A proposed ban on the sale of new gas-powered lawn equipment in the Denver metro area may be off the table after state health department staff recommended an alternate proposal that merely bars state and local government use of gas machines in summer months.
The Regional Air Quality Council, the government-designated advisory group charged with monitoring and fighting the ozone problem in nine Front Range counties, is asking the state Air Quality Control Commission for both a new sales ban and a block on all government and commercial landscapers using gas-powered machines in the summer.

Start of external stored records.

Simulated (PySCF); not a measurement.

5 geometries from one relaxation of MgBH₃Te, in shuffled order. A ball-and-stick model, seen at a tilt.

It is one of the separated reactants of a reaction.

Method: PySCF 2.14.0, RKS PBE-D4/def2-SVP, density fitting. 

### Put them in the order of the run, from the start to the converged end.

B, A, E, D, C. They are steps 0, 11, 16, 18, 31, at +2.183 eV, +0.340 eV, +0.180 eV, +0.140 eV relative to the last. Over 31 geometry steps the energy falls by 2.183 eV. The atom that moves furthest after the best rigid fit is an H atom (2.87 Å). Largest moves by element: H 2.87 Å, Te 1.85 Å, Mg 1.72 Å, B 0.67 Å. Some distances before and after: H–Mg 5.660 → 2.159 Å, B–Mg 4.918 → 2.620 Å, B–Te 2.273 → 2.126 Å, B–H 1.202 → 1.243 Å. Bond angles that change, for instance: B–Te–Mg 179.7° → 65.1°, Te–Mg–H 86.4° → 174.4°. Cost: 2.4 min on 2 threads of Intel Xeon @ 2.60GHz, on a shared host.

Air monitoring and environmental experts say lawn and gas equipment contribute a small but measurable and controllable portion of Colorado’s ozone violations. Gas mowers and blowers used by homeowners and small commercial operations can be replaced easily by improved clean electric models, they say, with government rebates.
The staff of the air quality commission, at the health department’s Air Pollution Control Division, instead put forth a competing proposal for commissioners to consider this week. Staff recommendations are often given preference by the commission. This one deletes any sales ban and applies the summer-use ban only to gas equipment controlled by state or local government agencies.
Environmental groups are holding out hope they can persuade state commissioners to accept the tougher RAQC proposal.
“It’s important that all of us — governments, commercial operators and individuals — shift away from dirty, loud gas-powered lawn mowers and leaf blowers as quickly as possible,” said Kirsten Schatz of CoPIRG, a nonprofit that backs the sales ban. “Every bit of pollution we prevent from entering our air makes a difference for our health and quality of life.”
RAQC will be speaking for its original proposal, spokesperson David Sabados said.
“We spent a lot of time doing stakeholder meetings and getting input from our board, who voted to submit ours as it was,” he said. “I think it’s great that this issue is getting so much attention and we can all present our views and have a robust discussion about the best way forward.”
The RAQC’s recommendation, set for introduction at the AQCC’s September meeting this week and a possible vote in December, would:
- Ban the sale of new gas-powered smaller equipment in the nine-county nonattainment area on Jan. 1, 2025.
- Ban the summertime use of gas-powered smaller equipment by institutions or “public entities,” and the private contractors they employ in the same nonattainment area starting June 1, 2025.
- Ban commercial entities from using existing smaller gas-powered equipment during summer months starting June 1, 2026.
The RAQC’s proposal would not be statewide, but would cover all the counties where the EPA says air pollution exceeds ozone attainment standards, threatening the lung and heart health of millions of residents. The ban would affect sales and use in Denver, Douglas, Arapahoe, Jefferson, Adams, Broomfield, Boulder, Weld and the nonmountainous portions of Larimer County.
The EPA in 2008 set national ozone health limits of 75 parts per billion, then revised it downward in 2015 to 70 ppb. Colorado’s most populous counties have been violating those standards for years, and after some gains have recently moved again in the wrong direction.

Colorado air pollution monitoring officials have said gas lawn and garden equipment contributes 2.5 ppb to that total on an average day. (Front Range monitors in recent summers have frequently registered daily highs 80 ppb and above.) Large portions are also blown in from out of state, or created by emissions from oil and gas production — facing multiple rounds of new controls — and vehicles, where rules have been passed to encourage transition to clean electric power.
The Air Quality Control Commission’s agenda this month also includes discussion of other possible pollution control measures that could be included in EPA-mandated blueprints to attain the ozone standards within the next few years.
In contrast with the RAQC recommendation, the air pollution division staff counter-proposal on lawn and garden equipment would:
- Bar state government agencies’ use of gas-powered push and hand-held lawn equipment smaller than 25 horsepower from June 1 to Aug. 31, beginning in 2025. The usage ban would also apply to contracted entities.
- Ban the same summer use by municipal and state governments within the nonattainment area beginning in 2026. That ban also includes any entities they contract with for work during that time.